This past summer I spent five weeks volunteering in Romania in Brasov on the Oyster Worldwide childcare volunteering programme.
Volunteering in Romania
The work was quite possibly the most fulfilling, challenging and fun thing I’ve ever done. I divided my time between three children’s homes: one for abandoned young girls, one for physically disabled children, and one for children with behavioural problems. My role was to occupy these children. The homes, although staffed by loving passionate workers, are completely understaffed. And those workers who are there, work relentlessly to sort out admin, finance, food and safety. So, who plays with the kids? You do! The work does require an adapting and fearless personality, for you will be confronted with things that are completely new and often upsetting for you. However, that isn’t to say it’s not amazing fun: I spent my days playing football, drawing, teaching English, having my nails painted, making bracelets, helping kids walk and, essentially, acting as a human climbing frame. I encountered the cutest, sweetest, children I’ll ever meet, and made some real bonds that I will never forget.
Making the most of life in Romania
Romania as a nation is a bit of a mystery to those in Northern and Western Europe, particularly in England where certain sectors of the media treat the country and its people with great suspicion. But Romania needn’t be a mystery, nor should it be treated with suspicion. Instead, it is quite simply one of the most beautiful, welcoming and curious countries I’ve had the privilege of visiting.
Brasov is surrounded by sprawling greenery. Watching over the town from the top of Mount Tâmpa stands the word “Brasov” in great big white letters, a humorous and ironic spin on Hollywood’s famous city sign. From the sign, you’re treated to two stunning views. From one side you can see the whole of
Brasov, from its traditional settlements and gorgeous renaissance and gothic architecture, to the more recent communist developments. And from the other side, hills roll for miles and miles, providing an pretty sublime scene of greenery.
The volunteer flat sits at the foot of Mount Tâmpa (I could see the sign from my bed). The flat is cosy and well-equipped, and quite literally a three minute walk from all the town’s action. Your Oyster rep Razvan lives upstairs and provides a constant source of humour, help and, er, nagging. He completely dedicates himself to you, putting himself out there and working tirelessly to make your stay inch perfect. He’s your shift-shaping friend and boss. And if, like me, you’re lucky enough to have lovely flatmates (Oyster tends only to attract the best) then that really adds to it: it was great having interesting people to chat, cook, socialise and watch the World Cup with.

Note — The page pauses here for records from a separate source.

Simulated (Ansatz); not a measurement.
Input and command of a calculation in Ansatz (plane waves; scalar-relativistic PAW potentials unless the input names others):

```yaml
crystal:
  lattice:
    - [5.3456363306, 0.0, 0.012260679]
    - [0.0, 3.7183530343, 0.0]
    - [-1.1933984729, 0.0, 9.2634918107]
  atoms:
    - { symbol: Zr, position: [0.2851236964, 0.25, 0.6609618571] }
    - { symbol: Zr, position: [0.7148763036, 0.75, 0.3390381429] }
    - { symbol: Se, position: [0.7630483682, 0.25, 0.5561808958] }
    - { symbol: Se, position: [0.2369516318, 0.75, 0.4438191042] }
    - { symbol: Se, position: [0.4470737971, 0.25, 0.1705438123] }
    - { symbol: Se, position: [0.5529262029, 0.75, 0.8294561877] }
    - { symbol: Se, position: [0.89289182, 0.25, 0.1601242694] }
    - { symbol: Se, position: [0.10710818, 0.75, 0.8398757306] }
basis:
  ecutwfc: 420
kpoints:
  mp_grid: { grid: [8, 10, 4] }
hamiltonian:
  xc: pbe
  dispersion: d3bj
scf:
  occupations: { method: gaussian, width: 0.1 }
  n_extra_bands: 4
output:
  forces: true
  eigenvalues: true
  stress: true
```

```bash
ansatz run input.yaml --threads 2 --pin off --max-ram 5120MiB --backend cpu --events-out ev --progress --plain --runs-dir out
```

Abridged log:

Weekends are spent however you please. The work is full-on, so quite often I felt a strong desire to slouch and spend the day in bed. Yet, I still managed to visit castles, fortresses, museums, churches and bars. You are able to take day trips to Sighisoara, Sibiu and other neighbouring towns. It’s also really worth extending your trip to see some of Romania’s other beauties, including Timisoara which is one of the most vibrant cities I’ve ever visited. There’s loads to do in and around Brasov itself. Bran Castle is fascinating and I’d really recommend checking out the Brasov art museum for a mere 17p. Naturally, the food in Brasov is excellent and varied, and the beer is really good.
Why you should do this
My time in Brasov was an unforgettable experience, one that required hard work but offered never-ending rewards. It was eye-opening, moving, and really really enriching. I had initial concerns over whether I, a privileged English teenager, was to pass through these homes for my own life experience. That is simply not the case: this isn’t orphanage tourism, this is a job that makes an impact on the children with whom you work. It provides them with support they’d otherwise not receive, and it does so in a responsible and sensitive manner that puts the children first. Romania is a developing country, but there is so much work to be done and you can be an invaluable part of that.